Kathy Teachout, my sister-in-law, has just retired from the city council of Smalltown, U.S.A., after two consecutive terms. She succeeded David, my brother, who had previously held the same seat on the council for two consecutive terms. It was a natural development for them both: they’d long been deeply involved in a variety of worthy local causes, and so they decided that the time had come to step up to the plate and run for office. My admiration for what they did was—and is—boundless. “I don’t mean to sound pompous,” I told Kathy the other day, “but that’s what democracy is all about.”

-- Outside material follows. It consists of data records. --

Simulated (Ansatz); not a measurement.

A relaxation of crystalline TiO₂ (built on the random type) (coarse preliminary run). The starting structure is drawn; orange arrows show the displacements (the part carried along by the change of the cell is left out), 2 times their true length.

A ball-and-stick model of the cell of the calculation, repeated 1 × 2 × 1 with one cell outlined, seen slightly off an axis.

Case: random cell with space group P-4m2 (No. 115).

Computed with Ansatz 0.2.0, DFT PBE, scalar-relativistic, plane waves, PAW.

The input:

Unlike them, I’ve never gone in for community service, perhaps because I’ve never had a real community to serve. But I did spend a very anxious year working the graveyard shift on a suicide hot line in Illinois, and when Dana Gioia asked me to sit on the National Council on the Arts for a six-year term back in 2005, I said yes without thinking twice. I saw his offer, I said at the time, as “an opportunity to give something back to the arts after a lifetime of pleasure and profit.” I meant every word of it. When that kind of opportunity is offered to you, it seems to me that you have something of an obligation to take it. I never regretted having done so.
I’m proud of having sat on the NCA, but it doesn’t hold a candle to what David and Kathy did to make the town in which the three of us grew up a better and safer place to live. They took their duties with the utmost seriousness and put in a lot of hard, committed work, and the local citizens showed their appreciation by re-electing them to second terms—for which they both ran unopposed. In a small town where pretty much everybody knows you, there is no higher praise.
Now that they’ve finally returned to private life, Kathy is trying to decide what to do with the one-dollar check that she received the other day in payment for her services. “I don’t know whether to cash it or frame it,” she says. Me, I’d frame it, and hang it over the mantelpiece.